Measures aim to boost UK competitiveness by compensating for high electricity network costs
PRODUCERS of cement and lime have welcomed plans announced yesterday (11 October) by the Government to boost UK competitiveness through compensating for high network charges as part of the ‘British Industry Supercharger’.
The Mineral Products Association (MPA), which represents UK cement and lime manufacturers, says the network charges compensation announced by the Department for Business and Trade will ease electricity costs and narrow the disparity between the UK and EU industrial electricity prices.

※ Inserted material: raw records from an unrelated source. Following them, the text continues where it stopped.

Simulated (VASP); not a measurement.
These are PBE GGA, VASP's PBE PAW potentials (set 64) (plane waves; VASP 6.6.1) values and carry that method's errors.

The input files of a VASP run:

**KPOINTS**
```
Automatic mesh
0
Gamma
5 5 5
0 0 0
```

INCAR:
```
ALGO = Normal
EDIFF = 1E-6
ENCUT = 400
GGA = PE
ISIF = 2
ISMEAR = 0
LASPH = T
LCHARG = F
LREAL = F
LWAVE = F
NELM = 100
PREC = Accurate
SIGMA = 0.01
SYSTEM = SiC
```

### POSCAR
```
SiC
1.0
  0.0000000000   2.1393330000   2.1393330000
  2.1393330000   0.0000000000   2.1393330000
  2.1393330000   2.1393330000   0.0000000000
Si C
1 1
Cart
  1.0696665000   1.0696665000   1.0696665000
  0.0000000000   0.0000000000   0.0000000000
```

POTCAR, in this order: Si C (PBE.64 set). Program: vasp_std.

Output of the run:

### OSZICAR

It adds that combined with other elements of the Supercharger proposals, this will go some way towards supporting the industry’s ability to compete with overseas manufacturers.
The British Industry Supercharger comprises three measures, aimed at creating a more competitive and sustainable industrial sector:
Increasing the existing Energy-Intensive Industries Renewable Levy Exemption scheme from 85% to 100%
Introducing a 100% exemption from the costs of the Capacity Market
Compensating 60% of the charges incurred by the industry’s use of the electricity grid via a Network Charging Compensation Scheme.
The total package will save eligible businesses an expected £24 to £31 per MWh.
Dr Diana Casey, the MPA’s executive director for energy and climate change, said: ‘After lengthy discussions exploring the challenges faced by cement and lime producers, and the knock-on impact for the UK economy as a whole, we are pleased that the Department for Business and Trade has acted quickly to achieve a major step forward for the industry.
‘The cost of electricity is considered a contributing factor to increasing imports of cement into the UK, which have slowly crept up by about one percentage point per year until 2021 and 2022 when they shot up by four percentage points per year.
‘Fair electricity prices will be absolutely critical for cement and lime producers to continue to decarbonize in line with our roadmaps, especially the transition to carbon capture, usage and storage, which will significantly increase power demand. If electricity prices are not competitive, they could be a barrier to producers delivering on our net-zero commitments.
‘Even with the new Supercharger measures, in the UK we still pay more than competitors in the EU for electricity and that disparity puts cement and lime producers at a disadvantage. Although today’s action is a real breakthrough, we look forward to continuing the dialogue with the Government to ensure cement and lime producers can remain competitive.’